The Whig Party had already begun to disintegrate, and the 1852 defeat was effectively its death knell. Many southern Whigs joined the Democratic Party. Others joined one of two new political parties, the Republican Party, which formed in 1854, and the "Know-Nothing" Party, which had a comet-like zenith in the next few years.


The Election of 1856
The issue of slavery continued to divide the country, as more and more states and territories formed. California, in 1848, was the first state to be admitted as part of the Mexican Cession. Other states soon followed; and as they joined, the issue of whether their residents could be slave-owners was high on the list of contentious issues. Stephen A. Douglas, a Senator from Illinois, championed the idea of "Popular Sovereignty,", which would allow a statewide vote on slave ownership.
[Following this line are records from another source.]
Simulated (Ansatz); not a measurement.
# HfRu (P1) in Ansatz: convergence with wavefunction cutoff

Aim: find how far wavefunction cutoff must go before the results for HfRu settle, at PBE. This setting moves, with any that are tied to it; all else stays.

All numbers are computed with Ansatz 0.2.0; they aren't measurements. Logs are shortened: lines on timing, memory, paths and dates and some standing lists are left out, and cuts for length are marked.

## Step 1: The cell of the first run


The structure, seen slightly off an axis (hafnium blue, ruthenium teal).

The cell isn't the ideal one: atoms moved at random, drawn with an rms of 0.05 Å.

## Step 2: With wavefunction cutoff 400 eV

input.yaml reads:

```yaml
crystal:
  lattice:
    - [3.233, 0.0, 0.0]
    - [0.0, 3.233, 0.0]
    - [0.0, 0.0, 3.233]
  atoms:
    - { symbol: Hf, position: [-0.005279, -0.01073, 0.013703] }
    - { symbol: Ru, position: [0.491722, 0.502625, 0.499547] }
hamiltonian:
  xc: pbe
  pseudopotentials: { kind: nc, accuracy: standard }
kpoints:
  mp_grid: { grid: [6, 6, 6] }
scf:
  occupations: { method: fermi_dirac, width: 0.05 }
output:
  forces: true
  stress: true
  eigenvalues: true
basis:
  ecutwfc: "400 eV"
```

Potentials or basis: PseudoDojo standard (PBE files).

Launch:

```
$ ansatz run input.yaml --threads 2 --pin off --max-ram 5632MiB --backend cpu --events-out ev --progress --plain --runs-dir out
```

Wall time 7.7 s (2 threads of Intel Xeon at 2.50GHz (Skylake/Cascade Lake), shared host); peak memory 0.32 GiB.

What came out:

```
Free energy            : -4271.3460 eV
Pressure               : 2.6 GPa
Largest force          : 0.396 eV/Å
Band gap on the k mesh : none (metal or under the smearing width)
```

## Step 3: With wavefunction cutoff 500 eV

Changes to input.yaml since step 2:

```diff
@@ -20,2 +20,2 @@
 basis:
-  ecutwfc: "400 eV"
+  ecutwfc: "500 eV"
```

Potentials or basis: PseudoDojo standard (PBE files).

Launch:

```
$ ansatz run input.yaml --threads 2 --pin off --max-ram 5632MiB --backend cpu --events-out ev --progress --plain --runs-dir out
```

The idea of Popular Sovereignty was cemented in the Kansas-Nebraska Act, a 1854 statute that further split the country along slavery lines. The Democratic Party passed over Franklin Pierce in favor of James Buchanan, who had nearly won the nomination four years previously and was at that time the U.S. ambassador to the United Kingdom. The Republican Party ran as its first candidate John C. Frémont, from far-west California. Fremont, a vocal opponent of the expansion of slavery, spoke out against the Kansas-Nebraska Act because it "allowed" slavery if the residents of either Kansas or Nebraska chose to "allow" it. Also running a presidential candidate was another new political party, the American Party, or the "Know-Nothing" Party, as they were more commonly known. This party's candidate was former President Millard Fillmore. He and most of the other former Whigs joined this party.

Buchanan won a majority of the electoral votes, 174-114. Fillmore's Whigs won Maryland and got eight electoral votes. Election results showed that Fremont had next to no support in the South, foreshadowing what the Republican Party could expect at the next election.


The Election of 1860
Tensions over slavery continued to dominate the national landscape in the mid-to-late 1850s. One result of the Kansas-Nebraska Act was that the Kansas Territory became a hotbed of both slave-owners and abolitionists. Neighboring Missouri was a "slave state," and many Missourians spilled over the western border into Kansas to try to influence the "popular sovereignty" vote.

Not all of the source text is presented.